To demonstrate the effect of thrust

Materials Required:

Sand

Procedure:

1. First, you stand on the sand on your feet.

2. Lie down on the sand with your whole body.

Observation:

1. While standing on your feet on sand, your feet go deep into the sand.

2. While lying down with your body on sand, your body will not go deep into the sand.

Conclusion:

1. Pressure depends upon the area on which it acts.

2. The effect of thrust on sand is larger while standing than lying.

ACTIVITY-2

Take a transparent plastic pipe. Also take a balloon and tie it tightly over one end of the plastic pipe. Pour some water in the pipe from the top. What happens? The balloon tied at the bottom stretches and bulges out. It shows that the water poured in the pipe exerts a pressure on the bottom of its container.

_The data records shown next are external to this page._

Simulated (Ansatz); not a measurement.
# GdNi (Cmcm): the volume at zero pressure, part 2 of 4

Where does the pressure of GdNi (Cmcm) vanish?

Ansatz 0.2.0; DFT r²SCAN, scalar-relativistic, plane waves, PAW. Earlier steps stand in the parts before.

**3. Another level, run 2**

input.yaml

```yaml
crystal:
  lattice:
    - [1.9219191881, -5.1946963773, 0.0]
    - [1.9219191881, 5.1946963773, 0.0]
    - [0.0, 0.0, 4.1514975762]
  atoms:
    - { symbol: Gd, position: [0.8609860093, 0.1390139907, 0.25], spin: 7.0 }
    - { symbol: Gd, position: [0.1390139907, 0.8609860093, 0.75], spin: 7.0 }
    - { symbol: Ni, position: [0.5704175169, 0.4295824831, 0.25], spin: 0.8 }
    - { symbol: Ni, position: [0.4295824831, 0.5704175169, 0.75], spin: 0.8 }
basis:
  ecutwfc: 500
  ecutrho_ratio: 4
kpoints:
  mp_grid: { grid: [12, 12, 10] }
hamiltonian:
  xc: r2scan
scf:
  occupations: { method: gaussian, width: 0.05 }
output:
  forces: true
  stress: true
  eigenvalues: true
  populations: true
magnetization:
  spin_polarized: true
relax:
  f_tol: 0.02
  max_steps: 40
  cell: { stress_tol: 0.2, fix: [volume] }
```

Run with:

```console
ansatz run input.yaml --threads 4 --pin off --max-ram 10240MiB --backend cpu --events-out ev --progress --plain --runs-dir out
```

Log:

Aim: To demonstrate that water exerts pressure on the bottom of the container.

Materials Required: Plastic pipe, Balloon, Water.

Procedure:

1. Take a transparent plastic pipe and a balloon.

2. Tie the balloon tightly over one end of plastic pipe.

3. Keep the pipe with the closed end at the bottom.

4. Pour some water in the pipe from the top.

Observation: The balloon tied at the bottom stretches and bulges out.

Conclusion: Water poured in the pipe exerts pressure on the bottom of its container.

ACTIVITY - 3

Take a large plastic can. Punch holes with a nail in a vertical line on the side of the can as shown in figure. Then fill the can with water. The water may just dribble out from the top hole, but with increased speed at the bottom holes as depth causes the water to squirt out with more pressure.

Aim:

To demonstrate that pressure increases as depth increases.

Materials Required:

1. Large plastic can.

2. A sharp nail.

Procedure:

1. Take a large plastic can.

2. Punch holes with a nail in a vertical line up on the side of can every inch or several centimetres.

Observation:

1. Water dribbles out from top hole.

2. Water from bottom hole flows with increased speed.

Conclusion:

Depth causes water to squirt out with more pressure.

ACTIVITY - 4

Take two liquids of different densities say water and oil to a same level in two plastic containers. Make holes in the two containers at the same level. What do you see? It can be seen that water is squirting out with more pressure than oil. This indicates that pressure depends on density of the liquid.

Aim:

To demonstrate pressure depends on density of the liquid.

Materials Required:

1. Two plastic containers, 2.Water, 3. Oil (Both same volume), 4. Sharp nail

Procedure:

1. Take a water and oil to a same level in two plastic containers.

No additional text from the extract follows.